Motivation: in the theory of fusion categories one is interested in "d-numbers": an algebraic number $\alpha$ is a d-number if for any Galois conjugate $\beta$ of $\alpha$ the ratio $\frac{\alpha}{\beta}$ is a unit. Let us look at d-numbers contained in the number field $K$. It is clear that d-numbers form a group under multiplication; this group contains two obvious subgroups: units and rational numbers. An exact sequence $1\to U\to K^\times\to K^\times/U \to 1$ and Hilbert theorem 90 show that the quotient of d-numbers in $K$ by the units and rational numbers is precisely $H^1(G,U)$.

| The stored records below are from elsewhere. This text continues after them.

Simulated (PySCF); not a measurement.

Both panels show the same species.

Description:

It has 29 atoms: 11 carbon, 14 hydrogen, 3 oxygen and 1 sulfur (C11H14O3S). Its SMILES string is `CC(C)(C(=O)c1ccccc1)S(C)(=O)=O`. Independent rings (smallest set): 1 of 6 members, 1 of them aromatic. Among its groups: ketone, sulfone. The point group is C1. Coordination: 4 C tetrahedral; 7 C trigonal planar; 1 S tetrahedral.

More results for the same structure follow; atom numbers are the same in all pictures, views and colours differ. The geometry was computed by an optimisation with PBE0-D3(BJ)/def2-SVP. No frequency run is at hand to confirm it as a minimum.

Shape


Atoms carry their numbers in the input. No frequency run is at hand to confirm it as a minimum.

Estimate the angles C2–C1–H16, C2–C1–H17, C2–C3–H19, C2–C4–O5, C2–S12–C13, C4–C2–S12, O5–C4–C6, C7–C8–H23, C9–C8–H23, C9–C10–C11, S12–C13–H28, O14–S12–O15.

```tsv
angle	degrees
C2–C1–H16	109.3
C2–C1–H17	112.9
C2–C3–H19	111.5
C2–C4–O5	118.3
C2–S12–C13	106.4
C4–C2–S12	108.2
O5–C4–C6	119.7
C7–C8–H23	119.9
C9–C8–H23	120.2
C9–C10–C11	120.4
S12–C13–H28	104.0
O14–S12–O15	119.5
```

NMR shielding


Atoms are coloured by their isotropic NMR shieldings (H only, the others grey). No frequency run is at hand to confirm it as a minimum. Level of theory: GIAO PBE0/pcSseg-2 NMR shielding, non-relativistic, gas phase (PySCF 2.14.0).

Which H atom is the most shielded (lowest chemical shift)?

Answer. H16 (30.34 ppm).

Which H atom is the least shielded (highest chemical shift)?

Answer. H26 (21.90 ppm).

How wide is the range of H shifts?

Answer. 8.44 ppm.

In the theory of fusion categories one is mainly concerned with the case when $K/Q$ is abelian and totally real. Using the properties of Herbrand quotient one shows that if $K/Q$ is cyclic (and real) of degree $n$ then the order of $H^1(G,U)$ is $n$ if $K$ contains a unit of norm $-1$ (this is always the case if $n$ is odd) and $2n$ otherwise. I suspect that group $H^1(G,U)$ is cyclic or direct sum of two cyclics in these cases but I don't see how to prove this. I don't know how to extend this computation to more general extensions (say, to biquadratic).

Finally, the computation of norm of a d-number gives a map from $H^1(G,U)$ to positive rationals modulo $|G|-$th powers. What can be said about image of this map? This seems to be nontrivial even for quadratic fields not containing a unit of negative norm.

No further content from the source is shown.